A current account is a bank account that gives you instant access to your money and is most commonly used for everyday spending.
Your salary, pension and benefits can be paid into it and you can use it to set up direct debits and standing orders, or to pay for bills and purchases immediately.
You can switch your account to another bank or provider to make the most of rewards and offers. Some banks will give you free cash, low or no overdraft fees, or a better interest rate just for switching to its current account.
To find those rewards and the right account for you, you can compare current accounts.
There are lots of different types of current account to choose from, some will be free but others will charge you a monthly fee.
Many accounts now offer switching incentives - cashback, gift cards or a higher interest rate are just a few examples - but make sure you check the small print so you don’t end up paying more for a small cashback incentive.
Many of these accounts also offer an overdraft facility - so if this is an incentive you’re likely to use, check how much interest you’ll be charged, if any.
If your current account is in credit when all the bills and outgoings are covered, perhaps look at a higher interest rate to earn on your balance.
If you find yourself short at the end of the month on occasion, you might benefit from an overdraft facility to give you some breathing space. Look at the overdraft limit and compare the charges that may apply. Don’t be tempted into negative credit by your overdraft though.
If you’re just looking to change bank or account, or you’re chasing rewards and cashback, watch out for monthly charges that may claw back any surplus you accumulate. But some current accounts have no charges and you may get some positive interest when you’re in credit too.
You may find that you have fewer choices between current accounts if you’ve got a poor credit history. Overdrafts and in-credit interest aren’t usually part of the package. Bad credit current accounts are generally for people with a poor credit history and there to help if you’re managing debt.
There are a few different types of account to choose from - you just need to pick the right one for you.
These can be a great option if you have a poor credit score and just like your bank accounts without all the bells and whistles.
You’ll have all the standard features of a current account - for example, you can pay in money in cash or cheque form and set up direct debits, but you won’t have access to an overdraft and you may not be given a debit card.
These are current accounts with extra benefits like travel insurance, breakdown cover or mobile phone insurance included. You could even get discounts at chosen restaurants.
You’ll be charged a monthly fee and you’ll want to check whether you actually have any of the perks already so you’re not doubling up on insurance - if that’s the case, you’ll be paying for nothing.
Look out for a high annual equivalent rate (AER), which is the interest you’ll earn on your bank balance.
In a bid to attract customers, banks and building societies are offering current accounts with appealing interest rates, in some cases they could even be higher than easy-access savings accounts.
They could have strict criteria for you to follow, like paying in a minimum amount each month, so read the terms and conditions carefully.

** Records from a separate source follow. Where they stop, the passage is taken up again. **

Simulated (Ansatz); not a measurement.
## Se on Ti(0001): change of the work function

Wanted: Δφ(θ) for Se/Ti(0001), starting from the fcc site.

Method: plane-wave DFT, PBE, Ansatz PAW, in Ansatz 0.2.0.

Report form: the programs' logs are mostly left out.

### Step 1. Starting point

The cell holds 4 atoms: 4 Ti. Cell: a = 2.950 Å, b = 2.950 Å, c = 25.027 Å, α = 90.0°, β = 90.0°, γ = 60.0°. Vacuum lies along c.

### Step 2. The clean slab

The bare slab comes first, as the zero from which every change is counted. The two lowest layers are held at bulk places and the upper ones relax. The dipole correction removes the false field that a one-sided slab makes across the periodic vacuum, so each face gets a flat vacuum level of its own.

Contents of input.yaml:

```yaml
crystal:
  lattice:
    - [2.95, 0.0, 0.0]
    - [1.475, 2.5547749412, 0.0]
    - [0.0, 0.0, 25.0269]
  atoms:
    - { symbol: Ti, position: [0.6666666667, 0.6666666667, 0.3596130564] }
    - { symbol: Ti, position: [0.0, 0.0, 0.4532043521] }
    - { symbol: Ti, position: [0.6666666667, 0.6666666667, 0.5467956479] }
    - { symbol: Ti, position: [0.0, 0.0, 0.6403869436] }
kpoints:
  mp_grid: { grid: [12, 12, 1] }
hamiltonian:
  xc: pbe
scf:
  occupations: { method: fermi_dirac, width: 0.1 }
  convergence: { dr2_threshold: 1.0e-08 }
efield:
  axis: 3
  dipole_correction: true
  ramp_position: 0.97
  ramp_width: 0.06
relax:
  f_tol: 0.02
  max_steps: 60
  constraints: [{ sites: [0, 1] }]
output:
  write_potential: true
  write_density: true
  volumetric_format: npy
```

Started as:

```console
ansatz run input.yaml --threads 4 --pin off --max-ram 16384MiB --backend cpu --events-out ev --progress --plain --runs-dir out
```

If you have your own company, you may want to think about a business bank account which allows you to keep track of your business expenditures. Some will give access to an overdraft facility too which could help with cash flow.
However, it’s likely that you’ll be charged a monthly fee and perhaps even a transaction fee.
How your cashback current account works will depend which one you choose. Some offer it in the form of a percentage reimbursement (around 1-2%) on your household bill payments. Others will give money back when you spend in certain shops.
You may be charged a monthly fee for the privilege though which could outweigh the benefit of any cashback.
Heading off to university is an expensive time and the right student current account can really help, especially if it has an overdraft with a long 0% interest period.
Some may even have freebies to tempt you, but it’s important to make sure it has the key features you need. Stay out of the red to avoid being charged unplanned overdraft fees.
By not comparing current accounts, you could be missing out on helpful incentives, or better interest rates on your in-credit balance.
Perhaps you’re paying a higher fee on a overdraft facility than you need to? Or paying for account services you don’t require, like breakdown cover or mobile phone insurance.
Always make sure you know the fees and charges relating to an account and what they cover so that you’re not doubling up on insurance.
Some accounts have certain terms attached to them. For example, you might have to manually switch direct debits to your new account, or deposit a certain amount per month. If you don’t follow the guidance, the bank may not honour the switch
If you use the seven day current account switch guarantee, you will have to close your old account, this will be done automatically and all payments will be transferred to your new account.
Most accounts come with a debit card and online banking, as well as a mobile app. Some won’t, so if you need them for your day-to-day money management, make sure they’re included.
With so much choice on the market, you need to find the account that’s going to make a difference to your finances.
Look out for:
Accounts that give you extra, like packaged and cashback current accounts, could charge you a monthly fee
Would it be useful to have an authorised overdraft? If so, consider the options available and whether you’ll have to pay a fee for going overdrawn
Consider whether the monthly fee will wipe out any cashback you would receive
Some packaged current accounts offer travel insurance policies as a perk. Make sure it provides the cover you need before travelling though
If your account includes breakdown cover, take a look at the terms and conditions to see if it includes everything you need
Avoid doubling up on insurance by checking if you already have mobile phone cover from your bank account before buying a separate policy
You could have access to 24/7 home emergency cover from your bank if an unexpected disaster strikes, like your pipes bursting
There may be a switching reward or a refer a friend scheme for opening an account with a different provider
Some accounts will require you to meet certain criteria to open an account with them, for instance, paying in a certain amount each month
This is arranged with your bank and will have a predetermined limit - you’ll have to pass a credit check before being accepted.
You may be charged a small fee for going into your authorised overdraft but be careful not to go over the limit as you’ll face steep charges.
This type of overdraft is when you go overdrawn without having an authorised overdraft in place and it’s a bad idea.
You’ll be charged for going into the red and it can get expensive, really quickly. There may be a cap on charges, but you should steer clear of doing this at all costs.
Yes, you can open a current account in two or more people’s names which makes it more convenient if you have shared bills. It’s important that you trust the other joint account holders as they’ll have access to your money and could affect your credit rating.
Some bank accounts will require you to deposit a set amount each month, as well as having a set number of direct debits. This could be the case if you’ve chosen an account with an attractive interest rate.
You can open a children’s bank account when your child turns 11. They’ll be given a debit card to withdraw money and shop online or in stores.
Often there’ll be a current account option for ages 11-16 and a more grown-up version for 16-18 year olds.